In my long love affair with Russian art and culture, the city of Tomsk plays a special role. The main reason for that is the research I have done on the Soviet playwright Nikolai Erdman, who spent about a year in exile in Tomsk in the mid-1930s. But I am not going into any of that today. Been there, done that.

In fact there are many things I’ve done every time I have been in Tomsk. And one of them invariably is to meet with Pavel Rachkovsky. Educated as an architect, since 1999 he has worked for an organization that has gone under various names but is now known as the Tomsk Oblast Department of Culture and Tourism. He is the head of the department of cultural heritage and ethnocultural policy. He is a member of the Union of Architects of Russia and a member of the Russian Photography Union. He is a scholar whose research and photos are often dedicated to the extraordinary and extraordinarily unique wooden architecture of Tomsk.

All of that is impressive, indeed, although it only scratches the surface of Rachkovsky’s contributions to his city’s well-being. And none of it comes close to saying anything about this unique and invaluable individual. Tomsk is one of the few cities in Russia that has, to one extent or another, worked to preserve its amazing wooden architecture. Rachkovsky is one of the quiet warriors, battling fiercely to see that developers don’t pull down architectural monuments overnight, and that people trying to rezone historical quarters for personal gain don’t get their way.

Rachkovsky has taken me on some walking tours of Tomsk that I will never forget. You see, he not only loves his city, he knows virtually every centimeter from east to west and north to south, and, what is most astonishing, he knows everything there is to know about every notable building you may encounter or every interesting person who may have inhabited a specific building. At least so it seems to me.

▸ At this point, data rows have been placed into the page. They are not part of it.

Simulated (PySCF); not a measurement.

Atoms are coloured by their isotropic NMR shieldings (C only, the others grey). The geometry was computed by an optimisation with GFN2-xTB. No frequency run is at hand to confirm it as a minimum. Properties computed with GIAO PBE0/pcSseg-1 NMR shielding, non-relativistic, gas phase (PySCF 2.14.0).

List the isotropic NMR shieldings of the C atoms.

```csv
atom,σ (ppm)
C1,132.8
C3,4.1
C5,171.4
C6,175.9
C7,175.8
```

Consider the walk we took on Saturday. I decided it was time to begin making a few dents in my ignorance about this city I have come to love, and I put together a list of addresses that are connected with important writers, painters and musicians. I asked Rachkovsky if he would walk me around them so that I could get a feel for their place in Tomsk, physically and figuratively speaking.

Being the person that he is, Rachkovsky turned half of his Saturday over to me to oblige my request. As I have come to expect, he gave me much more than I had bargained for.

As we fought a swirling, icy wind, trudging from building to building associated with the populist writer Gleb Uspensky, the ethnographic and travel writer Vyacheslav Shishkov, the novelist Ilya Erenburg, the publisher and bibliophile Pyotr Makushin, the painter Vadim Mirzoyev and more, I began hearing entire histories of people and places I wasn’t prepared to hear.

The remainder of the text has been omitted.